On Tuesday, registered voters in Hancock County, as well as those throughout West Virginia, will head to the polls in the May primary.
At this point, the race for the GOP presidential candidate is all but wrapped up with only Mitt Romney continuing to maintain a high profile on the election trail.
But this primary is more than about which candidate earns the delegate votes that West Virginia has available.
This election is about what people you would have representing your state at the national level; it's about what people you would have governing your state; it's about what people you would have leading your county; and it's about what people you would have in charge of your schools.
Most all races Tuesday will determine what two candidates vie for the position come the general election in November.
For U.S. Senator, incumbent Joe Manchin and Sheirl Fletcher, democrats, face off in order to compete with republican John Raese.
In the race for governor, incumbent Earl Ray Tomblin faces opposition from Arnie Moltis on the democratic ticket, while republicans Bill Maloney and Ralph William Clark square off.

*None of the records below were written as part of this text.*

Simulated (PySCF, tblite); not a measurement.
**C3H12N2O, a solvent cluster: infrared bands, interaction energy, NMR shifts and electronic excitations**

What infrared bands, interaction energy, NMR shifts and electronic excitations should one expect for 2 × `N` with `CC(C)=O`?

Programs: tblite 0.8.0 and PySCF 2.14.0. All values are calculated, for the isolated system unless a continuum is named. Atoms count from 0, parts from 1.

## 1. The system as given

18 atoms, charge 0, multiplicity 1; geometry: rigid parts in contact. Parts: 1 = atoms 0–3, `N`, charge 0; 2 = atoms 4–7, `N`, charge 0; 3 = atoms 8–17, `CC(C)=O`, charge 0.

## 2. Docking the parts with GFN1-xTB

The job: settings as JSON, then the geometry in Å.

In the House of Delegates race, voters select two from each party on Tuesday and then four candidates will vie for the two Delegate positions in the fall. For the democrats, incumbents Randy Swartzmiller and Ronnie Jones are matched against Marilyn Boyd, while the GOP has Justin Bull and Carl Thompson on the ballot.
Hancock County will have a new sheriff in November and on Tuesday voters will decide what two men will compete for that position - Ken Thorn, Ralph Fletcher and Ted Dragisich are on the democratic ballot, while Creston Kennedy, Ralph Haggerty and George Village compete in the republican race.
And for county magistrate, which three will be elected in November, voters must dwindle the list of candidates on the democratic ticket from four to three. Running are incumbents Scott Hicks, Mike Powell and Betty Baurer with a challenge from Curt Parkins. On the republican ballot, current sheriff Mike White is running unopposed.
The only race Tuesday where all votes are final is for the Hancock County Board of Education. There are three candidates for two open board seats with incumbents Jerry Durante and Patsy Brancazio challenged by Michelle Chappell.
And finally, voters will have a levy before them as the Hancock County Animal Shelter on Gas Valley Road is seeking a four-year renewal that would provide it $100,000 yearly.
We urge all registered voters to head to the polls Tuesday. It's important.